I spent a lot of years in a sea of depression. Waves of feeling like I would drown would come and go, followed by seasons of blissfully floating and soaking in the sun. I had always sensed that this wasn’t normal – that this wasn’t the life that God wanted for me – but I was too afraid to do anything to fix it or to even acknowledge that there was anything to fix. After eight years of denial, I finally hit my rock bottom and made the decision to do something about it. I began seeing a Christian counselor to address my depression and it was the most terrifying yet life-giving thing I have ever done.
I vividly remember the first few minutes of my very first session with my counselor. I admitted that I was nervous. When she asked why, I told her that, while I knew I was broken, I was afraid to find out that I was more broken than I was aware of and that I would be unfixable. I’ll never forget her response as she gently smiled back; “But don’t you think that the God who created you knows how to perfectly fix you?” And with that I dove into the journey of rescuing myself.

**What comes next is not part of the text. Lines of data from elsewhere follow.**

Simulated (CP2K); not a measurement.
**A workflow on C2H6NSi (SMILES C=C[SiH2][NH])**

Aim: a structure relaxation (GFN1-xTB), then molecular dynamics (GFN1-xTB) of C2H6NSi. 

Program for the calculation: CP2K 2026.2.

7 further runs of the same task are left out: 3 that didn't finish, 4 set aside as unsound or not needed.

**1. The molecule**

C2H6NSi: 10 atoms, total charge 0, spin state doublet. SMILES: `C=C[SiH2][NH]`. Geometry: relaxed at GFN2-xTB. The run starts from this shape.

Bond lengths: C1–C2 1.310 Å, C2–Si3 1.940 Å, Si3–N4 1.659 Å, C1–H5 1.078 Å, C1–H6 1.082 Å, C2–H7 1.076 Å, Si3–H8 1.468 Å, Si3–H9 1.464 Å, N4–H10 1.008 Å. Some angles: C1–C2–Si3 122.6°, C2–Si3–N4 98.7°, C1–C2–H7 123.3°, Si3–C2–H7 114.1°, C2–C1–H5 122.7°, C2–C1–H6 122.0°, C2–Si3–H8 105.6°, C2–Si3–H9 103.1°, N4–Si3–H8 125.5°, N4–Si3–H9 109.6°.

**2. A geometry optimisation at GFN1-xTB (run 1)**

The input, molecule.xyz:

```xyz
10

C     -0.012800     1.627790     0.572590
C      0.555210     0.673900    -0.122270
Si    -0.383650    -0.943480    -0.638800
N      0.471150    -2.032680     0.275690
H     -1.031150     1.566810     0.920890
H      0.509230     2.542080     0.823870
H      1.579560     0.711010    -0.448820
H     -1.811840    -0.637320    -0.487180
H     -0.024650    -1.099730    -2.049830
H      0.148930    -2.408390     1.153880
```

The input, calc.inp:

I don’t know what kind of sea you may be swimming in. Maybe your sea is one of depression like mine. Yours may be a sea of isolation, shame, fear, anxiety or addiction. While it may feel like you are drowning, there is hope that you can take steps to rescue yourself and begin swimming to safety. So what do those steps look like and how can we best implement them?
Admit your brokenness.
The first step in rescuing yourself is that you have to acknowledge that something is wrong. You will never be able to start swimming to safety if you don’t first accept that you’re drowning. This can look differently, depending on the issue. For me, I had to admit to myself that what I was dealing with was more than just a tough season or a bad mood. It was something much more serious. We can’t ignore our challenges and expect them to get better.
Have the courage to begin swimming.
The process of rescuing yourself can be terrifying, even in the safest of environments. Wounds can be reopened and you might discover things that shock you to your core. When these things begin to swell, hold on to this verse:
“Have I not commanded you? Be strong and courageous. Do not be afraid; do not be discouraged, for the Lord your God will be with you wherever you go.” Joshua 1:9 (NLT)
A few months into my journey, I thought I was making great progress, but then something was uncovered that brought back the feelings of drowning. I was blindsided by it and I felt discouraged. Instead of giving into that feeling, I stood firm. I refused to let that wave set me back and rob me of the progress I had made. Because God is with us always, we don’t have to be afraid to discover these things, to find out how deep and wide our brokenness may reach. We can courageously begin to heal with the help of God.
There isn’t any one best way to start taking those steps towards recovery. For me it was finding and meeting with a Christian counselor. We started meeting weekly (although there were a few times we met bi-weekly), but the frequency has lessened based on the season. For you it might be finding a mentor, confiding in a close friend, or joining a group. Whatever route you choose, do it courageously with God and in time your sea will begin to look like a puddle.